Change in FER standards expected to help fuel shift to EC motors
Something significant is on the horizon for HVAC energy conservation regulations. For the first time, the U.S. Department of Energy (DOE) is regulating energy efficiency standards for an individual component instead of the entire HVAC system. These new fan energy rating (FER) standards for gas-fired furnace fans will kick into effect on July 3, 2019. The new standards will require a shift to electronically commutated motors (ECMs) from the induction motors that have been much more commonly used.

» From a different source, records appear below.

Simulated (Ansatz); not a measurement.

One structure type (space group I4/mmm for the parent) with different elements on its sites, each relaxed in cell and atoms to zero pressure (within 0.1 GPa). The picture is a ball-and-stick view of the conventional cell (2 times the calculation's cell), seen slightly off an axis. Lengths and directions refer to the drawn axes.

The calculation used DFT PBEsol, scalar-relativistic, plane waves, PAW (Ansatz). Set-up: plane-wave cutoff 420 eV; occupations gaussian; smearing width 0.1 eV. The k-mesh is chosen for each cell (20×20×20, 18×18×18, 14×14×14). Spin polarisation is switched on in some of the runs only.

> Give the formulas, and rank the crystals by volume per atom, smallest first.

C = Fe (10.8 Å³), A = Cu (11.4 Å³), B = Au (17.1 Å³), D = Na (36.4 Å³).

The DOE estimates that this change in FER standards will net a savings of approximately 3.99 quads of energy and reduce carbon pollution by as much as 34 million metric tons. That’s close to the amount of electricity used each year in 47 million homes. The change is also expected to keep as much as $9 billion in the pockets of American homeowners through 2030, thanks to decreased home electricity bills. These anticipated savings are impressive and will require a major shift in technology. They’ll also require HVAC and motor manufacturers to think outside the box as they juggle meeting both the new standards and customer expectations.
Nidec Motor Corporation market manager, Rich Bardgett, recently shared some of his thoughts on this anticipated change in technology. “It’s all about CFM per watt. How much air can you move at the greatest efficiency? That’s what everyone’s striving for. Consider states like California, which struggles to keep up with power production. You know they’re doing whatever they can to pull that strain off their grid. Legislation has been implemented impacting pool pumps, and now the FER regulation will address the efficiency of HVAC equipment. That’s what it’s really all about. Greatest efficiency at the lowest cost.”
Balancing affordability with improving technology
This switch from induction motors to ECMs offers such a strong opportunity to meet the new FER standards because induction motors currently operate at only ~60 percent efficiency, while ECMs offer a much better efficiency rate of ~80 percent. Of course, developing innovative new products (and retooling existing ECM offerings) to meet these increased standards also brings the challenge of balancing affordability and reliability along with feasibility.
Even with increased upfront costs, the DOE estimates that homeowners will save approximately $340 to $500 over the furnace fan’s lifetime. On the other hand, consumers will be doing some mental mathematics when an existing induction motor breaks. They’re likely to consider whether they prefer to pay those increased upfront costs to shift to a higher efficiency furnace that will utilize an ECM (saving more money and energy overall) or pay less today to repair an existing induction motor.
Bardgett believes that manufacturers can highlight several ECM benefits to help entice consumers to upgrade their furnaces now rather than waiting. These motors provide quieter starts and operate more quietly than their induction motor counterparts. Increased comfort is another consideration. ECMs operate at a longer cycle with a lower input, meaning that heating and cooling is much more consistent with far fewer sharp temperature fluctuations.
“What OEMs are trying to do with some new motors and systems is make sure that they’re always delivering a constant amount of air depending on whatever the setting is for that speed. So if you’re on cooling and it’s supposed to be 1400 CFM—say you close a couple of the vents in your house and change the static pressure within your duct system—and a constant torque motor, that’s going to affect how much air it delivers. Torque on a motor might remain constant but the amount of air coming out won’t, so a constant CFM motor is going to help make sure it’s delivering that right amount of air so when you’re opening and closing various vents, you’re still getting the correct amount of airflow delivered in the home.”
Tapping in to the home automation trend
One other attractive benefit that manufacturers may start including with their ECMs in the future is that of home automation. According to Bardgett, “We’re rapidly moving toward greater and greater home automation and the technology you have with an ECM in the furnace system creates another opportunity in home automation. For example, I can control my smart thermostat and garage door from my phone; others can control their home lights remotely. It seems like that technology is becoming more and more commonplace. I can definitely see tying HVAC systems and furnace fan motors in to home automation at some point.”
In the months remaining before these new FER standards take effect, OEMs and motor manufacturers are considering how best to meet market and regulatory needs. Some will choose to launch ECM-powered furnace systems to fulfill those requirements and also repurpose current offerings that already satisfy the increased standards. These manufacturers will likely see the biggest bang for their buck by offering both replacement induction motors as well as innovative ECMs that meet the increased FER standards. It’s a win-win strategy that will help them to meet market demands – whichever way individual homeowner calculations shake out.